A Door Must Be Kept Open Or Shut

Alfred de Musset
Osborne Studio Gallery, London SW1

A Door Must Be Kept Open Or Shut at Osborne Studio Gallery

In the UK, French theatre generally means Molière, Feydeau and Cyrano de Bergerac. When did playgoers last have a chance to see a play by Alfred de Musset?

Probably the only thing most English people know about Musset (1810-1857) is that he had a tempestuous affair with George Sand, six years his senior. An alcoholic, he led a melancholy and dissipated life and was dead by the time he was 47.
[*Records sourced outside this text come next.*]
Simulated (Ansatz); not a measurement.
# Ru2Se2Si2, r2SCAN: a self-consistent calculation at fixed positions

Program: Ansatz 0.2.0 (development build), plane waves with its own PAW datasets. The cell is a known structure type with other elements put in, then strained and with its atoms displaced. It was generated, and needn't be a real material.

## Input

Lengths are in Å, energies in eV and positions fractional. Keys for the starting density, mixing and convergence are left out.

Musset, Romantic, dramatist, poet, novelist and dandy, was a detached and cynical observer of life. A Door Must Be Kept Open or Shut (Il faut qu’une porte soit ouverte ou fermée), published in 1845 but not performed until 1848, is set in a small salon in Paris and is one of his bitter-sweet comédie-proverbes, a comedy of manners, a duel between the sexes. Love, as Musset points out, makes for the very best comedy.

These small-scale, sophisticated, intelligent, psychological comedies, which illustrate well-known proverbs, were extremely popular with professional and amateur actors in 19th century France. The French film director Eric Rohmer continued the tradition in the 1980s with a cycle of six film proverbs.

A lonely baron pays a social call on a marquise, a widow, approaching thirty. Fortified by her wit, grace, beauty, money and rank, she affects a fashionable cold indifference to men and their conceited and everlasting love-making, which she pretends to find intolerable. She is the cruel lady par excellence, a tease, who knows how to make men suffer.

But then men, as she knows from experience, are liars and deceitful. She doesn’t believe the baron is really in love with her and thinks that he is just going through the motions, like everybody else, with a litany, full of insincere and patronising compliments, expressed in the most hackneyed of love phrases. She presumes he wants her to be his mistress.

Musset’s proverb, translated by Peter Meyer, is a refined and delicate entertainment, a charming trifle, written in a style which recalls the plays of Marivaux and which later influenced Jean Anouilh. Director Martin Parr updates the action to 1955; no doubt, to save money on costume and furniture. The civilised badinage is eloquently acted by Christopher Staines and Katherine Heath in a tiny, intimate art gallery, seating only 30.

The production, which lasts just 50 minutes, is framed and punctuated by Musset’s poem, “Le rideau de ma voisine” (“The curtain of my neighbour”), which is sung by Ana Maria Rincon to a musical score by Laurence Cummings.

One-act plays were highly popular in the Victorian and Edwardian era as curtain-raisers and afterpieces. It might be a good moment for other producers also to revive the genre either in the evening, as Martin Parr has done in Belgravia or at lunch time, as the Butterfly Theatre Company has done at the St James Studio in Victoria. There are a great many one-act plays by famous classical and modern writers waiting to be revived.